Hi,
I’ve encountered some problems with an OpenMP offloading program that uses shared memory.
According to OMP111, the data of globalized variables will be optimized into shared memory.
Using the command below to compile the following code sample:
clang++ -O3 -fopenmp -fopenmp-targets=nvptx64 --offload-arch=sm_89 test.c -o test
#pragma omp target data map(to: A[0:N][0:M], B[0:N][0:M]) map(tofrom: C[0:N][0:N])
{
#pragma omp target teams distribute
for (int i = 0; i < n; i += TILE_SIZE)
for (int j = 0; j <= n - 1; j += TILE_SIZE)
for (int k = 0; k <= m - 1; k += TILE_SIZE) {
// use of shared memory
float sA1[TILE_SIZE][TILE_SIZE];
float sA2[TILE_SIZE][TILE_SIZE];
float sB1[TILE_SIZE][TILE_SIZE];
float sB2[TILE_SIZE][TILE_SIZE];
// other memory copy and computation
...
}
}
If I set TILE_SIZE to 32, the program works fine, but if TILE_SIZE is set to 64, the program crashes. So I suspect this might be a shared memory optimization issue.
According to this, I also tried:
env LIBOMPTARGET_SHARED_MEMORY_SIZE=256000 ./test
but the environment variable seems to have no effect and the program still crashes.
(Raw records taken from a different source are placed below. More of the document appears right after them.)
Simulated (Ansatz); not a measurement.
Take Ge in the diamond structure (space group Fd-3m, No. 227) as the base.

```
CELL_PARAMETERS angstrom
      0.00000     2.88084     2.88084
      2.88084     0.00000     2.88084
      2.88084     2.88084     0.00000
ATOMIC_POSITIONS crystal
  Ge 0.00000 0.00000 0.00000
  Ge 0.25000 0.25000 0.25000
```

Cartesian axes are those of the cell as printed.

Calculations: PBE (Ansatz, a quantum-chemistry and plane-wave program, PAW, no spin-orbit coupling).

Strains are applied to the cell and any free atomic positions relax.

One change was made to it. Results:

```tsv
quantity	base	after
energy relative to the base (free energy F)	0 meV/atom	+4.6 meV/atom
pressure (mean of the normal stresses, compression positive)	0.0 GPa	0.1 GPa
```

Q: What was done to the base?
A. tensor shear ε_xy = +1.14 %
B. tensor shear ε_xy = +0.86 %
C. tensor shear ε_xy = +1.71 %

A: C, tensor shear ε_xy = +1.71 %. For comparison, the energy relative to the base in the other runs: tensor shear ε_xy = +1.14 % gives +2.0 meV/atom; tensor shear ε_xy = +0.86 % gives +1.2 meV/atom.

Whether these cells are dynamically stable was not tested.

I’m using LLVM 19.1.6 with the following settings:
cmake -G Ninja -DCMAKE_BUILD_TYPE=RelWithDebInfo \
-DCMAKE_C_COMPILER="clang" \
-DCMAKE_CXX_COMPILER="clang++" \
-DLLVM_ENABLE_PROJECTS="clang" \
-DLLVM_ENABLE_RUNTIMES="openmp;offload" \
-DLLVM_TARGETS_TO_BUILD="X86;NVPTX" \
-DLLVM_PARALLEL_COMPILE_JOBS=16 \
-DLLVM_BUILD_LLVM_DYLIB=ON \
-DLLVM_LINK_LLVM_DYLIB=ON \
-DOMPTARGET_DEBUG=ON \
-DOPENMP_ENABLE_LIBOMP_PROFILING=ON \
../llvm
Is this a shared memory allocation problem or could it be caused by something else?